The Great Serpent Mound of Ohio

Time is always included in any ultimate analysis, which means (to jump a few steps) that every ‘thing’ is ‘defined’ as a lineage, extending through-time.

-thus Bruce Charlton

One of the themes of this blog is something we call “integration.”   It is a real insight (though we now only perceive through a glass darkly, and though  the word ‘insight’ falsely implies its our genius, instead of the work of the Holy Ghost).

Let me explain.

Imagine a human body divided up into thousands of 2-dimensional slices.   A 2-d creature perceiving them  might see continuity between the slices but also puzzling changes that even seem to be discontinuities.   For a long time there are two objects, foot and leg slices, that are somehow connected in symmetry, then they merge, then the interior composition changes in puzzling ways, then two added objects arrive, the arms, then everything merges and becomes very different and terminates in tens of thousands of little specks. The last slices might seem to have little or nothing to do with the first.

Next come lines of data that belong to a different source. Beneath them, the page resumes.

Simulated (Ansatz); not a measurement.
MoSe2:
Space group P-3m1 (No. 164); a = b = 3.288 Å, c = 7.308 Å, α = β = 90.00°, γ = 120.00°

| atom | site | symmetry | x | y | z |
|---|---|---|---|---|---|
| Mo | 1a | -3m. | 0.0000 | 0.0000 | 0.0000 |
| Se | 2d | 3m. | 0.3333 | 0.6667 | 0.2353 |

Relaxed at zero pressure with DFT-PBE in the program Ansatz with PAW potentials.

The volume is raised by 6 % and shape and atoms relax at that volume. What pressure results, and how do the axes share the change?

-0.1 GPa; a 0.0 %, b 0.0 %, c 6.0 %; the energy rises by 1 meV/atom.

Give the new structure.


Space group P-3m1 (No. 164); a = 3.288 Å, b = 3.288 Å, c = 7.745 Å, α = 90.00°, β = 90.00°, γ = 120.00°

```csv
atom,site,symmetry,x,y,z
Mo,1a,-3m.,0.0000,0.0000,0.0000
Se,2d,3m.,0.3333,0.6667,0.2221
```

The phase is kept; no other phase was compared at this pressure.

We perceive our bodies this way.  We see ourselves as 3-dimensional objects when we are actually 4-dimensional objects.  The current 3-dimensional object is actually a slice in one moment of time of your body.

Imagine that as you progress through time you make a tunnel in space.  The tunnel starts small, wiggles around a bit as your mother and sometimes father and others carry you ad move you.  It becomes more sinuous and curvy as you develop your own walking.  The tunnel gets larger with time.  It gets into the adult portions of its 4-dimensional anatomy until it ends in death.  The elderly end of the body looks very different and has different functions than the baby or the fetal end.

You think of yourself as a four-limbed creature.  What you really are is a worm in time.

But even that mortal body, from womb to tomb, is just one segment of your actual self.  The whole you, if we begin at the end of you that is at the beginning end of your time-dimension, starts our looking like a spirit, acquires a new limb that we call the mortal body–a very useful one–then has other parts that are more purely spiritual–then has another limb that we call the resurrected body.  These are all you.  These are all part of what you look like and what you are.

Now we only perceive one slice of ourselves.  We see only the present.  Our only access to the past is memory, and our only access to the future is imagination, hope, revelation, and faith.  But one day we will have “all things before our face”–we will see and experience and be the whole of ourselves at once.  (Whether literally everyone will, or if this is only possible/bearable for the exalted, I don’t know.  I suspect that literally everyone will as much as they are able).

With this expanded perspective, lets reconsider some famous verses.  When Christ says ‘not a hair of your head will be lost,’ He does not say that you will eventually get a replacement, just as good.  He says that this hair, now, will not be lost.  When Alma talks about the Resurrection, he does not speak of replacement.  He speaks of restoration–everything will come back to you.  Your moments as a teenager, as a child, as an adult, will all become part of your consciousness again.  They will become part of who you are; but not in the metaphorical sense we usually mean that phrase, they will literally become you again.  Like a limb that went to sleep and lost its feeling or a sense that stopped working for awhile, they will wake back up and become part of you again.

This is why we don’t just live for the present.  Eat, drink, and be merry is the equivalent of saying “I don’t care about what happens to the rest of my body, as long as the slice of me 2/3rds up between my sternum and my Adam’s apple is doing fine.”  This is why we don’t only care about our future state and do sins and iniquities now if they could theoretically make things better in the future–it would be like gashing your arm to use the blood as lipstick for your face.

Every moment is valuable for itself.  It is never only a preparation for some future time.  You are never just building a relationship or building a capacity. This moment, now, is forever part of  your relationship and part of you.

Which brings us to integration.  Integration is the idea that all of you, the future and the present and the past parts, need to fit together.  You need to experience yourself as one healthy whole.  If you are getting drunk at one moment in your life and acting responsibly and soberly at another point, and trying to be healthy at another point, there is an ugly and meaningless contrast.  If you have sex with one woman and marry a different one, it doesn’t fit.  The parts of your life are ungainly and awkward when joined together.  You look like a chimera.

chimera - Wiktionary

Integration is beauty.

You can either achieve integration by living consistently always (this will look a lot, 100% in fact, like living the commandments and following Christ’s example of love) or you can incorporate the bad or sinful parts of your life into a harmonious narrative by making them part of a trajectory of growth through change and repentance.  Christ is the Great Integrator (this is literally what At-one-ment means).  In the atonement, Christ experienced your whole life, all parts of it at once, the way you someday will, and mastered them.

If you do not integrate then, I assume, the corrupted parts of your life history must be removed from you as if they had never been, like amputating a broken limb.